Sunday, November 15, 2015

New Telephone Consumer Protection Act (TCPA) Defense Tactic

The Telephone Consumer Protection Act ("TCPA") was enacted to protect consumers from the nagging calls from telemarketers and debt collectors.  The Act provided that suit could be filed in any state court of competent jurisdiction.  On January 18, 2012, the U.S. Supreme Court in Mims v. Arrow Financial Services, LLC held that federal courts could also have jurisdiction over TCPA cases.

Up until the Mims decision, the majority of circuits held that federal courts lacked jurisdiction over TCPA cases.  And attorneys for debt collectors and telemarketers argued that TCPA cases filed in federal court must be dismissed.  Prior to Mims debt collectors and telemarketers removed cases based only on diversity (if the amount in controversy met the threshold) or if the case was filed as a class action and met the requirements of the Class Action Fairness Act.

Now attorneys for debt collectors and telemarketers are removing TCPA cases filed in state court to federal court as a defense tactic.  State courts generally have different pleading requirements than federal courts.  For instance, most state courts require a "barebones" complaint that puts the defendant on notice of the allegations that it will have to defend.  But federal courts apply a heightened standard.  

Two major decisions changed the pleading standard.  In Bell Atlantic v. Twombly in 2007 and Ashcroft v. Iqbal in 2009, the Supreme Court announced a new pleading standard that shook the foundations of federal litigation. The decisions allow district court judges to dismiss a complaint if it does not set out a “plausible” claim—a departure from the rule established in the 1957 case Conley v. Gibson that a court cannot dismiss a complaint unless it is apparent that the plaintiff could prove “no set of facts” that would entitle him to relief.  In short, these decisions empowered district court judges to weigh whether sufficient facts have been pled to support the allegations in the complaint.  And if the judge finds the facts pled insufficient to support the allegations, the complaint can be dismissed.

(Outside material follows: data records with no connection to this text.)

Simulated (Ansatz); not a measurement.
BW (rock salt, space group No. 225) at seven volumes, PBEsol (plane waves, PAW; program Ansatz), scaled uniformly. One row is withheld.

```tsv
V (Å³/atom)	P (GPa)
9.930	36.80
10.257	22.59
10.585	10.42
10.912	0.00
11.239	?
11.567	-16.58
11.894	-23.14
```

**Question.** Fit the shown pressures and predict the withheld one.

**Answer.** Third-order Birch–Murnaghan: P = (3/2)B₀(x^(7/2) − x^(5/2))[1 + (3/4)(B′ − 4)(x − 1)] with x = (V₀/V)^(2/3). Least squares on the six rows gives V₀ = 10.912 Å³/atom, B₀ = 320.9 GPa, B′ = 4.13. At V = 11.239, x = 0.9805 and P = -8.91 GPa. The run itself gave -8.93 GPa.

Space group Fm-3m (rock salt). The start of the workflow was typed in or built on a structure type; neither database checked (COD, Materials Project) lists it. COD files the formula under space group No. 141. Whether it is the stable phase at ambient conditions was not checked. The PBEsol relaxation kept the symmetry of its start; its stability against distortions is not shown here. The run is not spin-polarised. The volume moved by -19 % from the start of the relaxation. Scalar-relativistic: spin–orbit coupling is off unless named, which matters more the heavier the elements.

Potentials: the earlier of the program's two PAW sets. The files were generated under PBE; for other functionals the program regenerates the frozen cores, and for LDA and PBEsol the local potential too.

Defense counsel for debt collectors and telemarketers are now using the combination of federal jurisdiction and its heightened pleading requirement to remove state court TCPA complaints to federal court and then to move to dismiss the complaint because it did not meet the federal pleading standard.  These complaints met the state court pleading requirements where they were filed, but may or may not meet the federal standard.  This is a type of forum shopping that the federal courts should reject.

But, not to be outdone, we have begun addressing the motions to dismiss and simultaneously filing an amended complaint that meets the heightened pleading standard.  At some point we hope to find a federal judge who will see the forum shopping and who will send the case back to state court.  But that hasn't happened yet.